We obviously won’t go into a lot of details on that for obvious reasons. But when we’re out hunting and I mentioned the word surgical, it is just that. We’ve got the data. We’ve got the team prepared. We’ve got the right set of tools to help make our team more efficient to help make our customers more successful.

Allen Mistysyn : Steve, the only thing I would add to that is we often talk about surveys painting contractors and the number one driver of their loyalty is who helps them make the most money. So the more reps we have in the field and our ability to spend more time with those painting contractors and doing demos with higher-quality products we can show them the efficiencies that they can gain so that they can grow their top line and their bottom line with the same number of painters because the labor markets haven’t improved dramatically. So that’s a value add that I think we can provide.

Operator: Your next question is coming from Arun Viswanathan from RBC Capital Markets.

Arun Viswanathan : Just maybe two questions on Paint Stores Group. So first of all, historically, I think you’ve been underpenetrated on the West Coast. And given one of your competitors now there has shut at stores. Is that something that you could maybe pivot and increase your store openings towards? And then my second question was basically on growth and margins. So it looks like you face your easiest comps in the second half in Paint Stores Group. Last year, you were up 2% to 4% or so in those quarters. So would you expect to be up kind of mid-single-digits in Paint Stores Group in the second half of this year towards the upper end of your full year guide for sales?

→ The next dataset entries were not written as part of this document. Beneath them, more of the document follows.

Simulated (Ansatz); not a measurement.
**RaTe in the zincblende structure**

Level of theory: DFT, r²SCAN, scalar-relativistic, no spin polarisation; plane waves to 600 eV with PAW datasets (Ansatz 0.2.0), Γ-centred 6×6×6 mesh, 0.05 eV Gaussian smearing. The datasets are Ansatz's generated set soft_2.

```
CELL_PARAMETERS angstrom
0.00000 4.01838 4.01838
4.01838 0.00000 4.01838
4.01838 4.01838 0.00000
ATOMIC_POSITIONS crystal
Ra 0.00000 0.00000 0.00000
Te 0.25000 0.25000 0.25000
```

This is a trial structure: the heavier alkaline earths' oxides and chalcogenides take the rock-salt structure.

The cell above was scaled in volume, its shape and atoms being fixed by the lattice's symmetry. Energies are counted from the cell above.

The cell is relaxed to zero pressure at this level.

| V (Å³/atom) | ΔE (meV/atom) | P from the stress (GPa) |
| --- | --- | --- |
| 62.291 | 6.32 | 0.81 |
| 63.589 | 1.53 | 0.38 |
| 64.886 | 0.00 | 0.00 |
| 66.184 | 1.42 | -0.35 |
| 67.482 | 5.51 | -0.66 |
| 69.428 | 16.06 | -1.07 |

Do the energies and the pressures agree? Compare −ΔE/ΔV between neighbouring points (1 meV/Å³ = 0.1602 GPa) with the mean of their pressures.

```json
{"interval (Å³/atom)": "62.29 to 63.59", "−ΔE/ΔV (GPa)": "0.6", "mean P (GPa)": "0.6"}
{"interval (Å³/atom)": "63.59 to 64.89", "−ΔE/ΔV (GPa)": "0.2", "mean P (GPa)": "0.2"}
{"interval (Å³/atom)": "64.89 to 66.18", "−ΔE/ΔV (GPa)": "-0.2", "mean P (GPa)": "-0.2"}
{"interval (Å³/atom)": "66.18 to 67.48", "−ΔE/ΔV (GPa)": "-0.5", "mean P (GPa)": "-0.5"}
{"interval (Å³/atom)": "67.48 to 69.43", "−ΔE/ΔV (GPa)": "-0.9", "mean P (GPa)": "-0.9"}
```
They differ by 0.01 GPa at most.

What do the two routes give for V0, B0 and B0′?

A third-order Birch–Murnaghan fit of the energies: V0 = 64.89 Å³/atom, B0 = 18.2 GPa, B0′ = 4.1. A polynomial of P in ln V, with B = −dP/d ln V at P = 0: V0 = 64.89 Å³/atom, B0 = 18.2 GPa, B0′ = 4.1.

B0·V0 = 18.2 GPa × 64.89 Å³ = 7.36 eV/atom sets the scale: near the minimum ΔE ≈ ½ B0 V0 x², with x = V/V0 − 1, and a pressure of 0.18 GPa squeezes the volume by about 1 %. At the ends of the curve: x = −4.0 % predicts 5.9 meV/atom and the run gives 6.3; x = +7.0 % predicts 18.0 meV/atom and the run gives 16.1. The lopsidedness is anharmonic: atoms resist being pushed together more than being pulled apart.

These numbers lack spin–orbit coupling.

Heidi Petz : Yes, Arun I’ll start with the first one, and then I’ll hand it over to Al to cover your second one. And by the way, nice job getting two questions into the one question. You did that really gracefully. So on the first one, yes I think your point on what was happening in the West. We’ve recognized the Kelly-Moore closure. And I would tell you that we have long and aggressively competed against Kelly-Moore with a lot of respect for them as a competitor. We are well positioned and are already beginning to serve some of their former customers. We expect to gain continued share here. We’re not going to comment on the potential size of the gains. But as I said earlier, you can expect us to be very aggressive. And I wouldn’t look at this through the lens of opening new stores necessarily there.

I think when something like this happens in our industry, we want to make sure that we’re very thoughtful about where real estate makes sense for us, talent that we’ve taken the steps and the actions to take the best of and we’re ready to go.

Allen Mistysyn : Yes, Arun, I think you’re right. We would expect that our second half would be in that mid-single-digit range. Of course, as we see the summer selling season unfold. We’ll look at those trends, look at indicators and certainly give an update to the street on our July call as appropriate.

Operator: Your next question is coming from Laurence Alexander from Jefferies.

Laurence Alexander : Just a quick one on industrial coatings, can you just characterize the landscape for bolt-on M&A how appealing it is currently and our multiples in discussions starting to drift down?

Allen Mistysyn : Yes. Laurence, as you said, I think in this type of uncertain environment, you do see multiples start to decline. You also see maybe a smaller pipeline than you would typically see in a growing market. That being said, I think we’re out — we know our — we’re confident in our strategy in industrial. We are actively pursuing bolt-ons that fit that strategy and accelerate that strategy. And as the markets turn and as there’s better line of sight to growth and that will be certainly well positioned with our balance sheet to make any acquisitions that we want to make and that fit our strategy.

Operator: Your next question is coming from Eric Bosshard from Cleveland Research Company.

Eric Bosshard : I wanted to ask about SG&A that you’re making to gain share. Al, you talked as rates moderated and there were some conversation earlier about improving remodel in the second half. And obviously, I think Heidi you said it the question is when. In a scenario where perhaps rates don’t go down and the remodel doesn’t improve. Do you sustain the investment? Is there a point where you tap the brakes a little bit on the investment that you’re being made and what is in that scenario, a bit of a slower environment? And then the second is, once we cycle this incremental investment, do we get back to where SG&A grows lower than sales?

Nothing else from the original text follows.